Thursday, July 2, 2026

Oz recession deepens

This is an unweighted composite index^ of the AIG (Australian Industry Group's) PMIs for manufacturing, services and construction, and S&P Global's PMIs for manufacturing and services.  The AIG indices have been smoothed with a 7-month centred moving average before inclusion in this composite index.

Conclusion: the Ozzie recession* continues.


^ Note on composite indices.

Since time series are subject to random month-to-month and quarter-to-quarter fluctuations, interpreting the data can be tricky. You can reduce this random variability by adding two or more statistically independent series together.  This will reduce the error term without affecting the underlying trend.  Or you can fit a moving average to the data, which also reduces the error term, as each month's "error" is statistically independent of the previous month's.  I tend to do both.  So, this composite index of 5 different time series, 3 of which have been smoothed before inclusion, should give us a much more reliable indicator of the economy than any single component.

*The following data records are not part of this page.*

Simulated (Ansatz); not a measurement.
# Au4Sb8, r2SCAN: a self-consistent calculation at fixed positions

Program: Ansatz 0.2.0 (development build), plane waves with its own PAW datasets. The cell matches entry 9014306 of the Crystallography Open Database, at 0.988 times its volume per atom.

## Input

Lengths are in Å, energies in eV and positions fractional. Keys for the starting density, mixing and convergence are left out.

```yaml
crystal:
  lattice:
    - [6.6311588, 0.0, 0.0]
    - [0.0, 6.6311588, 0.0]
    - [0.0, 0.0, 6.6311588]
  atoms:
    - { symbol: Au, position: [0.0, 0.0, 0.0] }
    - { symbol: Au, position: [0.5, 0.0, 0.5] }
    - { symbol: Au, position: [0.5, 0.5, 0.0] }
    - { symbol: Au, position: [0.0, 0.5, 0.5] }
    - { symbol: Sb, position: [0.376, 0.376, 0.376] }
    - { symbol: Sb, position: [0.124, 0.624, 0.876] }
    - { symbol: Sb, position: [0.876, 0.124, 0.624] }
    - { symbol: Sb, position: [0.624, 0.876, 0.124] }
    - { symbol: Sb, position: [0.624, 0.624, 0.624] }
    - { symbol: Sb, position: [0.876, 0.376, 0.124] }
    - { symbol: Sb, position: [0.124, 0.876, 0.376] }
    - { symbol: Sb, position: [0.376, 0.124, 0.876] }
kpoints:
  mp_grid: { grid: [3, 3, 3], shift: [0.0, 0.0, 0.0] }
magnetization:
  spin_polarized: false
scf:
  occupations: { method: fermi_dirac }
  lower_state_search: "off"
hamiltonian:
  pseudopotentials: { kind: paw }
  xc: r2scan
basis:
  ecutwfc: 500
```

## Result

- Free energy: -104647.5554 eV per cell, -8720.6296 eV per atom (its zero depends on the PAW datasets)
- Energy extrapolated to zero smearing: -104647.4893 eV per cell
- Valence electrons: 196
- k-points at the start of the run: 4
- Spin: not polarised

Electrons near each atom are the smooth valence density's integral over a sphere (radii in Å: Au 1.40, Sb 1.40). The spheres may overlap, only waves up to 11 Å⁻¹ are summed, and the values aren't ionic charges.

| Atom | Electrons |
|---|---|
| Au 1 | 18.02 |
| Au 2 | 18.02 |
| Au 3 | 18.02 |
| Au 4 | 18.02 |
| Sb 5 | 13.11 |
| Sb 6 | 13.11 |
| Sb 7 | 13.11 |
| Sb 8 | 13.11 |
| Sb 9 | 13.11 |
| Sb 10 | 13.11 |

* Note on the definition of a recession.

The conventional definition (in the media, anyway) is two quarters of consecutive negative GDP growth.   A moment's thought shows that this is not a useful definition.  Just one example—suppose GDP falls by 5% in Q1, rises by 0.1% in Q2 and falls again by 5% in Q3.  It is crystal clear that there has been a recession from Q1 to Q3.  The conventional definition would deny that a recession has taken place.  

Also, should you use GDP or GDP per capita?  If you have rapid population growth, as Australia has had over the last five years because of very high immigration, GDP per capita has on occasion fallen when total GDP has risen.  To most people that will "feel like" a recession, though one might argue that it isn't.

You could use smoothed GDP, by for example fitting a moving average to the data, and then seeing whether the moving average has declined.  Or, as I tend to, you could examine 30 or 50 or 100 series and see how many are falling or rising.  If more than half are falling, it's a recession.  That is what my diffusion indices attempt to estimate.

I haven't updated my Oz coinciding index or diffusion indices—I need to update my data banks, and the way I feel right now, that's all too tedious—but I'm quite certain Australia is in a recession.  However, I'll update my data shortly, and then confirm the exact month I think it started.